Grant Reaves: And so first off, the markets that we play in are primarily secondary cities in the southeast, so populations of around a million. So that's going to be Memphis, Tennessee, Birmingham, Alabama, Jackson, Mississippi, Little Rock, Arkansas, and places like that. So we don't want to play in the big tier one market and compete against REITs and that kind of those kind of people. But for the most part, there are three main reasons why we think Flux Industrial does well. It's very low supplied with a lot of demand. Nobody's built any of the products . M ost markets have played in the past 20 years and more and more demand as those markets, markets grow, but there's no more supply. Um, we're also buying them below replacement cost, which is huge. We're buying on average about $93 a square foot. Uh, we have looked at building this product and would cost anywhere from 140 to 150 a square foot to build. So we're buying it way less than the cost to build it. Um, and then 3rd is protected from the work-from- home piece. I mean, obviously, anyone here's office warehouse, they key in on the office piece, but if you need 70% of your workspace to be a warehouse, you can't go work from home. That's a manufacturer. That's a logistics company. That's somebody that needs a place for people to be able to go work. They're not going to go work over Zoom and do a logistics company. That just wouldn't work. Um, and then also kind of back on the supply- demand piece of things, the fact that we're able to buy below replacement costs. is mainly because the rents don't support new construction. So it protects the supply coming in on top of us because in most of the markets we play in, we see rents from call it eight to 11, maybe $12 a square foot to be able to make a deal work. If you're building it for 140 to $150 a square foot, your rent would have to be 15, 16 bucks. So no one is coming in and building on top of us if they ever did, because there is so much supply. And we do think that somebody eventually will just say the supply will be there. The people are just going to pay more on rent. That'll help us out because we'll be sitting next door at $10 rent. We can push to $13, or $14 and still be undercutting the new competition down the street. So it's a great place to sit mainly on the supply- demand kind of metrics overall.
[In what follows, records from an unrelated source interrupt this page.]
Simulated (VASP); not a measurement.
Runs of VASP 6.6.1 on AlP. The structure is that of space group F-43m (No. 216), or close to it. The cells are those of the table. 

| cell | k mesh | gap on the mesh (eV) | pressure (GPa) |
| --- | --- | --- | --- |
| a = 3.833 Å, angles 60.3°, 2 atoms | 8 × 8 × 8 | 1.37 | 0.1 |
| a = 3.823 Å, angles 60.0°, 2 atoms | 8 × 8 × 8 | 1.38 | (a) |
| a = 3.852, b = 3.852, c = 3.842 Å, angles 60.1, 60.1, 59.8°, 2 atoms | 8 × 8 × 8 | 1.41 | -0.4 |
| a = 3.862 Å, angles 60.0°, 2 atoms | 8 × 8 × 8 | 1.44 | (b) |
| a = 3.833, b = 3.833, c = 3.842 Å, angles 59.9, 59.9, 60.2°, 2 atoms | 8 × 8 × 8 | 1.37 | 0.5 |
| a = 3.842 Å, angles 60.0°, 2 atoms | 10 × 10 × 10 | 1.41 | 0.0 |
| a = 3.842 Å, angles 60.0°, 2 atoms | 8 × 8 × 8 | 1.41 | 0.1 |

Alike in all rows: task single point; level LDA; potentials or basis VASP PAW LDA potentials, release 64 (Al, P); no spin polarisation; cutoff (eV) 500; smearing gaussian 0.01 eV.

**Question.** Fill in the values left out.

Jim Pfeifer: Okay. And then what's the exit? If someone's investing with you and you're buying a new property, what's the projected exit? How long? Who are you selling to? Are you selling to the REITs? Is anyone rolling all these small properties up into bigger packages? How do you envision that going?

Grant Reaves: Yeah, so we mainly do 5-year deals. We have a fund open right now for Flex Industrial, and that's a 5-year closed-ended fund. And most of our syndications are also 5-year deals. We do look at certain markets to roll those up. So, Jackson, Mississippi, I mentioned a couple of times. We own a few buildings there already. We have a 158,000-square- foot portfolio under contract there right now to close next month. And so, we will roll up specific markets and sell those off, but we won't sell, say, the whole fund to one REIT, just because these are a little bit more fragmented properties. But usually, your exit's going to be to a more stabilized PE shop, kind of like ours. We're a value-add shop, so we won't hire IRRs, take a little bit more risk on that to be able to get those returns. There are a lot of buyers out there who want to stabilize flex-industrial properties that we can sell to. Mainly, we're buying stuff in the seven-and-a- half, eight-and-a- half cap rate kind of range. And we expect that to stay the same. It could compress a little bit, but we don't underwrite that. We always be very conservative on our exit caps for that reason.

Jim Pfeifer: Okay. And, so at Left Field Investors, you know, we're a community of limited partners. And so , the main thing we look at is we want to vet the operator and then we want to analyze the deal. So how would , an LP vet an operator like you, where you've, you, you, you're kind of new to industrial, you're in self-storage a while, so you're an established company, but you're in a newer asset class. So how do we vet you to make sure that, you know, you're capable of doing all that you say you are?

Grant Reaves: Yeah, and we own a lot more industrial than self- storage. So we own 10 deals currently about 500,000 square feet 300,000 of that is industrial. We have another 374,000 under contract. So I mean, we're well over two- thirds industrial now, but how we are set up in- house, we have a full- time asset manager, we have an in- house accounting, we have two accounts in- house, and then we have We also have our analyst myself and Jeremy and my business partners are kind of how that the management team works. And then we use local management. So we use usually a national commercial real estate firm. So, call yours or a firm like that to do the on the boots are on-the- ground management. We find that to be much. easier as well as they are located in that Memphis, Tennessee market. They know the good contractors. They know the good landscaping companies it doesn't make sense for us to be in Alabama and go out on a limb to learn how to learn landscaping companies in Memphis. And so we use local management as well as local brokers to do our leasing. That's been great as far as the acquisition side. After all, we get to see a lot of deals before they get to market because people know that we'll use them for management and then for leasing. As well as just from an operational piece, we're able to go into a single market and have five different buildings with one management company. We get to know them well and then have mainly Matt, our asset manager, who works hand in hand with the leasing agents of the property managers as well as Haley, our head accountant, who oversees the property managers' numbers as well.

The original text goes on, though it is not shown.